Hey everyone. Capone in Chicago. I still have a few titles left to review from the 2015 Sundance Film Festival. Here are a couple of great excellent selections that I caught while I was in Park City, both of which find the value of telling sweet, unconventional love stories, without choking us with sugar. Enjoy…


ME AND EARL AND THE DYING GIRL
One of the prevailing conversations at Sundance this year was that there was no one hugely anticipated, as there was last year with titles like WHIPLASH, BOYHOOD, or LIFE ITSELF. This being my first year, I was actually excited by this prospect because that meant that filmgoers and critics alike had to take a few chances and be ready to make a discovery. And while I certainly walked away with four or five titles that I’m extremely excited for you to see in the coming year (hopefully), perhaps the most unexpected triumphs of the festival is a film with one of the worst titles, ME AND EARLY AND THE DYING GIRL, which ended up deservedly winning the Grand Jury Prize (Dramatic) and the Audience Award (U.S. Dramatic).
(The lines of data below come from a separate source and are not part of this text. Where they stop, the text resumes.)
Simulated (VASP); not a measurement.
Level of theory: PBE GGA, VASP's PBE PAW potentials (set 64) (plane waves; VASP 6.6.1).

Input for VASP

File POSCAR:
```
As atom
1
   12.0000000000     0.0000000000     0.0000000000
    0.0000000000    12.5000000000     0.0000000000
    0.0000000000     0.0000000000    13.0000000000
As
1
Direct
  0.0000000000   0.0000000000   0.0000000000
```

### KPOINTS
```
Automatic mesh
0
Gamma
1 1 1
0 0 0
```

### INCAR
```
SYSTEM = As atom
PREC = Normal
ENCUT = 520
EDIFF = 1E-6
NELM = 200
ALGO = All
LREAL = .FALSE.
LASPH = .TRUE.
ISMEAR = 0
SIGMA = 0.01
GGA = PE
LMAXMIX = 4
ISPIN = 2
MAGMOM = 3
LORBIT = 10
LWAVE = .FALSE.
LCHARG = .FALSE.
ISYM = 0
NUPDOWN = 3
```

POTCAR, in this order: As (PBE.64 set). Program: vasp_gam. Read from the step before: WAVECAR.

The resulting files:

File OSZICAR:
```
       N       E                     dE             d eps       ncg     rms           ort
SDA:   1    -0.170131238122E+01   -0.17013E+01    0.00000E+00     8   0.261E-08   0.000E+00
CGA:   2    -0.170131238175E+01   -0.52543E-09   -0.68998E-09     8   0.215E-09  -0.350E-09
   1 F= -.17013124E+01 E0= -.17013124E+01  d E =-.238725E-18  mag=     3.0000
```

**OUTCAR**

And while I never comment on such things, I was excited to watch this work and see the commercial appeal (apparently so did Fox Searchlight, which picked it up for distribution on the day it premiered). I only mention this because it actually thrills me that a film like this could be a hit. It’s small, quirky, hilarious at times, and deals with genuine emotions in a way so rarely seen, certainly in films about teenagers. Working from a fully charged screenplay by Jesse Andrews (based on his novel), director Alfonso Gomez-Rejon (who cut his teeth on multiple episodes of “Glee,” “American Horror Story,” and one other feature, the recent remake of THE TOWN THAT DREADED SUNDOWN) comes up with something of a new visual language for high school-set movies, complete with inventive graphics, animation and a series of very funny amateur remakes of art-house classics.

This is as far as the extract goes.